Few individuals can say that they are an integral part of selecting a winner for what is largely considered the “Nobel Prize for Economics.” But, a lifetime of financial research and study has uniquely positioned Fisher’s Ingrid Werner for that opportunity.

Werner, the Martin & Andrew Murrer Professor of Finance, was recently named to the Prize Committee for the Sveriges Riksbank Prize in Economic Sciences in Memory of Alfred Nobel. The six-person committee, made up of finance and economics thought leaders, is responsible for selecting candidates for the annual prize.

“It truly is an honor to be a part of this committee and this award,” Werner said. “My colleagues on the committee, as well as the long and storied list of award winners and nominees, are giants in our field and have made incredible and lasting impacts to economic thought throughout the world. I look forward to contributing to all that this award stands for.”

Werner will serve a three-year term on the committee.

“The Fisher community is proud to see Ingrid’s expertise, insight and dedication to finance and economics rewarded with such a prestigious appointment,” said Anil K. Makhija, dean and John W. Berry, Sr. Chair in Business. “Few individuals have the working experience, research knowledge and acumen required for service on this committee; fortunately for Fisher and Ohio State, Ingrid possesses these skills and more.”

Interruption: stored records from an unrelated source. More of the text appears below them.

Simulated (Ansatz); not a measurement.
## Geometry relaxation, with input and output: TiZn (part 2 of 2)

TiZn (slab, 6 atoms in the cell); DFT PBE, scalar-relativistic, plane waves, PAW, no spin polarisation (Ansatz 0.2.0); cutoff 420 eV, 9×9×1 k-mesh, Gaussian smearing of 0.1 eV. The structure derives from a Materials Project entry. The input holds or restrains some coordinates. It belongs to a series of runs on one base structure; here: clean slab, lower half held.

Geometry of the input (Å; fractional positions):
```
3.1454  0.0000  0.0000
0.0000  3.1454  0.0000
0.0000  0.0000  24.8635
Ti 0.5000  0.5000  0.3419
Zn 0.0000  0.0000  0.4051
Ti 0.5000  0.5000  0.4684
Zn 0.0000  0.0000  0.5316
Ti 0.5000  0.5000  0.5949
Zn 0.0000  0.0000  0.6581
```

In addition to the committee appointment, Werner serves as the president of the Western Finance Association and a past president of the European Finance Association. She is on the editorial boards of a number of academic journals, including the Journal of Finance, Journal of Financial Markets and European Financial Management.

“This is a great honor for Professor Werner. She is deeply respected and regarded among the international finance and economic communities,” said Bernadette Minton, chair of Fisher’s Department of Finance and the holder of the Arthur E. Shepard Endowed Professorship in Insurance. “We are fortunate to have her on our faculty and her global economic perspective available to our students and college community.”

While not included among the prizes directly created by Alfred Nobel in 1895, the Prize in Economic Sciences in Memory of Alfred Nobel was incepted by the Sveriges Riksbank (Sweden’s central bank) in 1968. It has since been awarded by the Royal Swedish Academy of Sciences according to the same principles as the Nobel Prizes that have been awarded since 1901.

The first Prize in Economic Sciences was awarded to Ragnar Frisch and Jan Tinbergen in 1969.

“The honors keep coming for Professor Werner,” said René Stulz, a colleague and the Everett D. Reese Chair of Banking and Monetary Economics at Fisher. “Being appointed to the Prize Committee by the Royal Swedish Academy of Sciences is a great honor. It shows that the Swedish Academy knows something that we have known for a long time — that Ingrid is a great scholar with excellent judgment and true dedication to the field of economics.”